Andy Cecere: And that’s reflected in our revenue and net interest income guidance.

John Stern: Yes.

John cDonald: Okay. And then recognizing with the Fed decision, you’ve obviously got a lot more time to phase in the AOCI now. John, can you just give us a little more color on what happened in terms of the trend in AOCI this quarter? What are the pieces there? How do the swaps affect your burn-down time line? And just also if you could add on, what do you — how do you calculate the capital with AOCI today? It looks like maybe around 7%, something like that.

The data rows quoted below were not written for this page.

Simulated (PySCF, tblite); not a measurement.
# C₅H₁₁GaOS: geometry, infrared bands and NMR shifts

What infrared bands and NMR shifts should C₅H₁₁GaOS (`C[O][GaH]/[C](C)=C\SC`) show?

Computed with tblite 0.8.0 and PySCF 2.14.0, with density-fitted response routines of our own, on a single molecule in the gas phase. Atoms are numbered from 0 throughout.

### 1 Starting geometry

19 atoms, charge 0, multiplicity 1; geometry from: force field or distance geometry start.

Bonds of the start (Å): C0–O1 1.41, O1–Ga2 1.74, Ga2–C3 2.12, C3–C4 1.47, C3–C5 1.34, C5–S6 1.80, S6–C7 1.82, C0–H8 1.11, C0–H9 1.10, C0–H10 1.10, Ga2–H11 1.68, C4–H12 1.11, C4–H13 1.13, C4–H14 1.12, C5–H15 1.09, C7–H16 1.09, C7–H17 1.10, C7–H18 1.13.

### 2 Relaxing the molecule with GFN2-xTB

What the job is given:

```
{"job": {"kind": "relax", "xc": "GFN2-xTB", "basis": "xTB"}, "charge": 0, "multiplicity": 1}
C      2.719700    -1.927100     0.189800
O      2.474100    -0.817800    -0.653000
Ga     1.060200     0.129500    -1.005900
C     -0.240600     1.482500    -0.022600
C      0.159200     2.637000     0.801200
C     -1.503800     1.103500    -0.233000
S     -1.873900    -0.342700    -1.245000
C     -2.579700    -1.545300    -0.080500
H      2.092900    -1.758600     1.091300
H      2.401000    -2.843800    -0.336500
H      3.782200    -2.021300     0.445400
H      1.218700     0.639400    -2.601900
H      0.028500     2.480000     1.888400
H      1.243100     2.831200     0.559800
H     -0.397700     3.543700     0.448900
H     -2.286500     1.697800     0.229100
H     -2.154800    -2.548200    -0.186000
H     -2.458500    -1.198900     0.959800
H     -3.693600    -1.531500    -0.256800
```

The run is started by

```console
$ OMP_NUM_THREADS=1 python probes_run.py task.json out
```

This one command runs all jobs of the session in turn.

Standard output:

John Stern: Yes. So I think all in, it’s about — AOCI is about 250 basis points of impact. So I would say 7.2% is roughly kind of where I would think about it. In terms of the change in the AFS, obviously, rates backed up on the long end of the curve, 75 to 90 basis points, depending on treasuries or mortgages that you’re looking at. And that had an impact of about $1.4 billion in our — on an after-tax basis on our AFS securities book, which we would have expected and is consistent with the duration of our book, which we have continued to wind down, as I mentioned in our comments about — less than 3.5 years is our current duration. So that’s the effect of that. We are continuing to see — we will continue to see pay downs in that book, whether it’s the HTM or AFS. We have about approximately $3 billion or so per quarter that rolls off that book, and we’ll reinvest in the AFS side of things over time.

Operator: Next, we’ll go to Mike Mayo with Wells Fargo Securities. Please go ahead.

Mike Mayo: Just to be clear, how much of the $900 million merger savings were recognized in the third quarter results?

John Stern: Well, in terms of — we will get to a full run rate of $900 million, it’s probably $100 million or so is kind of the — in that range is probably what we were seeing. But it’s been growing in terms of the amount, and we’ll see that full benefit fall through in the fourth quarter.

Mike Mayo: So relative to the third quarter, the first quarter of 2025 could see $800 million of additional expense savings?

John Stern: No, because we’ve been — the savings have been generated all throughout the course of the year, and they have — they accelerate third quarter into fourth quarter, and second quarter, third quarter and the fourth quarter.

Mike Mayo: So what’s the cumulative merger savings? I guess how much more expense savings should there be when they’re fully realized in the first quarter relative to the third quarter?

John Stern: When we have the savings, we’ll have approximately $400-or-so million that has gone through this full year, and then we’ll expect to see that in the next coming year. But that’s embedded into our full year guidance of flat expenses between 2023 and 2024.